My question Mr. S, is what did the Bush administration do from September 11th, 2003 (when this article was published) until January 20th, 2009 to help prevent the economy from crashing?
Every attempt to end the practice of lending to unqualified borrowers was blocked by the democrats, and so was every attempt to lower gas prices. What else could the Republicans have done?
Not starting a pointless war in Iraq. Imagine what we could do with an extra 3 trillion ( Last I heard it was going to cost us)     

I think there’s more to this economic crisis then housing loans and gas prices. What about out sourcing jobs, unqualified and greedy CEO’s, S.E.C. failure to regulate, ect.

 The government in general is to blame here not just the democrats. Clinton & Bush both did their part and I don’t think it fair for you to sit here and just blame the party you don’t support.

 

This has nothing to do with the war, nothing to do with outsourcing, nothing to do with illegal immigrants supressing wages, nothing to do with NAFTA, etc. This has everything to do with housing, housing, and housing. Thats all folks. The democrats are to blame because they pushed this socialist "affordable housing" policy that brought down banks and mortgage lenders. I don't know of any so called expert that has blamed this recession on anything else (That being the housing crisis, not demcorats. They conveniently ignore the fact that democrats supported the cause and obstructed regulations).

All the other problems you mentioned have existed, literally, for decades. But only now those things bring our economy down? I do not think so.

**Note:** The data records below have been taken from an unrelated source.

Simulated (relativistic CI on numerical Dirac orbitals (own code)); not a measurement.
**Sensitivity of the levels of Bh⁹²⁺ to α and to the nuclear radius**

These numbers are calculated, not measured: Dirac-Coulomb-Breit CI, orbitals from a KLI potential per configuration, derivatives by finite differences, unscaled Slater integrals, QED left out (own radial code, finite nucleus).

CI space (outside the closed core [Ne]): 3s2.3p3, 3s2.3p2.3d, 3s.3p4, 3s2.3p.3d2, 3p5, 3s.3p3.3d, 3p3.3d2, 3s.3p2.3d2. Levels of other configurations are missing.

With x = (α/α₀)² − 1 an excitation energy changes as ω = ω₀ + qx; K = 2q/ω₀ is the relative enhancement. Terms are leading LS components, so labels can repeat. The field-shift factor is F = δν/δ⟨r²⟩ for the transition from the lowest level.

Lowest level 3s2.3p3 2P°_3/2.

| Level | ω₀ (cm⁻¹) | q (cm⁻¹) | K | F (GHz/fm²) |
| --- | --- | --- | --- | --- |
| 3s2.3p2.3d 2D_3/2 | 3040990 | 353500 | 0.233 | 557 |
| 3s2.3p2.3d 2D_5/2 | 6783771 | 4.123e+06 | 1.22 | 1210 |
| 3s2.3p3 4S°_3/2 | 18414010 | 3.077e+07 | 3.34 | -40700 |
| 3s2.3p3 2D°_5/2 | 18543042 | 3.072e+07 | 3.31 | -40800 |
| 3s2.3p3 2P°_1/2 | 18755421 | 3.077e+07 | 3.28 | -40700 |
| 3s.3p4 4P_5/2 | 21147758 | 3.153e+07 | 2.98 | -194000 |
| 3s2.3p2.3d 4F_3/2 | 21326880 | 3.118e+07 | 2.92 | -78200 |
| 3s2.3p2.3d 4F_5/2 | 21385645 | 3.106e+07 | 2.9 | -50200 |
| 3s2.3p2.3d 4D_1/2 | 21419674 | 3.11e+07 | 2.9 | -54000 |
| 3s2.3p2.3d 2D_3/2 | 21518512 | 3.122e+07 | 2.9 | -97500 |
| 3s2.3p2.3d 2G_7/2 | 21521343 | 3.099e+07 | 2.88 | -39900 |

Alright, for the sake of pushing this conversation further, I’ll go with housing loans being the only cause and I’ll agree that the dems blocking regulation undoubtedly made the situation worse but what did the Bush administration DO?

Did he ever speak to us about the potential crisis? Other then in 2003, did they propose any other plans?  

The only thing I ever heard was terror terror terror, 9/11, we’re winning the war in Iraq, and global warming isn’t real. Maybe if they fought as hard to stop an economy meltdown as they did to go to war with Iraq’s regime we wouldn't be in as bad of shape as we are now.
I don't think Bush or anyone in his administration knew it would be as bad as it has been. If they were Edgar Cayce, they would have made it a national issue and warned all of us that a major economic crash was coming. But nobody in Bush's administration was psychic.
Then what was the point of the the agency? 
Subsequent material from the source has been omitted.